This can be attributed primarily to people’s desire to keep their options open in case other conflicting opportunities emerge as the date and time of an event approaches. If they can afford to wait and see, they will. Therefore, their commitment will be secured and shared in advance only when they’re particularly confident they’ll attend an event, if they need to reserve a spot before it fills up, or if there’s some other similar prerogative.
Incentives to Share
Returning to the topic of sharing plans, it’s not only a matter of having interesting plans to share but being compelled to actually share them. And unfortunately, people don’t submit information to social networks because they love data set integrity or altruistically believe in giving as much as possible. They do it because the act of contribution selfishly results in something for them in return.

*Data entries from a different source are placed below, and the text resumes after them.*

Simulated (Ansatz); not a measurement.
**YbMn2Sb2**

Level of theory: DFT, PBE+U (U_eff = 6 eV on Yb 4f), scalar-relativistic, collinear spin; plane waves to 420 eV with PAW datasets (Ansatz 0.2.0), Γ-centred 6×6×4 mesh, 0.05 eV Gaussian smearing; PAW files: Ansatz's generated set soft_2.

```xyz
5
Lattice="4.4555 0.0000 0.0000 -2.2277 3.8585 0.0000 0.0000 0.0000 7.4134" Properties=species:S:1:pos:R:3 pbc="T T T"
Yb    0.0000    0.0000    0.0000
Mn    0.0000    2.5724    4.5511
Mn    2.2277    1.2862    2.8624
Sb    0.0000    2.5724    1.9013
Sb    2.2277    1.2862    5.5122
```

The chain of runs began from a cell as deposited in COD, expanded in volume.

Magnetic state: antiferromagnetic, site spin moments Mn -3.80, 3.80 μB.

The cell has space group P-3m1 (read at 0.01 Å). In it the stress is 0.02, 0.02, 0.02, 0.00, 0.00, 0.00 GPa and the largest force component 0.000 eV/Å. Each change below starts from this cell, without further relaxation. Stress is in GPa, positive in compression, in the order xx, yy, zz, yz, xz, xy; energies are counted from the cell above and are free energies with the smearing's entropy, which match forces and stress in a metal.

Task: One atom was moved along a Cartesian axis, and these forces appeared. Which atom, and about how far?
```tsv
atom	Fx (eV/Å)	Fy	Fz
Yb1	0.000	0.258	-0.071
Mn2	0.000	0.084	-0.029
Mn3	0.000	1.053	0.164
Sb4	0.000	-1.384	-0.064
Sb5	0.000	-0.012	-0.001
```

Most social networks feed primarily on vanity, in that they allow people to share and tailor online content that makes them look good. They can help people communicate to others that they’ve attended impressive schools, built amazing careers, attended cool parties, dated attractive people, thought deep thoughts, or reared cute kids. The top-level goal for most people is to convince others they are the individuals they want to be, whether that includes being happy, attractive, smart, fun or anything else.
This vanity compels folks to share content about themselves (or things they’ve encountered) most strongly when there’s an audience ready and able to generate validating feedback. When you post a clever photo on Instagram, you’re telling the world “I’m creative!” and sharing evidence to boot. Those who follow you validate that expression by liking the photo and commenting positively about it. The psychological rush of first posting the photo and then receiving positive feedback drives you to post more photos in the hope of subsequent highs.
Sharing plans, unfortunately, doesn’t present the same opportunity to show off and incur the same subsequent happy feelings. Some plans are suitable for widespread consumption and can make a person look good, such as attending an awesome concert or savvy conference. But, frustratingly, the vainest events are exclusive and not appropriate for sharing with others, especially in detail.
The feedback mechanisms aren’t nearly as potent either, since coming up with a worthy comment for an event is harder than commenting on a photo, and “liking” a plan is confusing when there’s also an option to join. The positive feedback of having friends join is itself unlikely since those friends have considerations to make before they can commit, and they’ll tend to defer that commitment for practical purposes, per above.
Additionally, if a user wants to show off the fact they’re at a cool event, there is little additional benefit to doing so before the event rather than simply tweeting or posting photos about it while at the event. An important exception is to be made for professionals who style themselves as influencers and want to be instrumental parts of how their peers discover events. This exception has indeed been responsible for much of our attendee-contributed event data among an early-adopter community of technology professionals.
Selectivity & Privacy Concerns
Vanity, of course, is not the only possible incentive for users to share their plans. There’s also utility to getting others to join you for an event you’ll be attending, but this turns out to be a weak incentive for broadcasting since most people prefer to be rather picky about who they solicit to join them for real-life encounters.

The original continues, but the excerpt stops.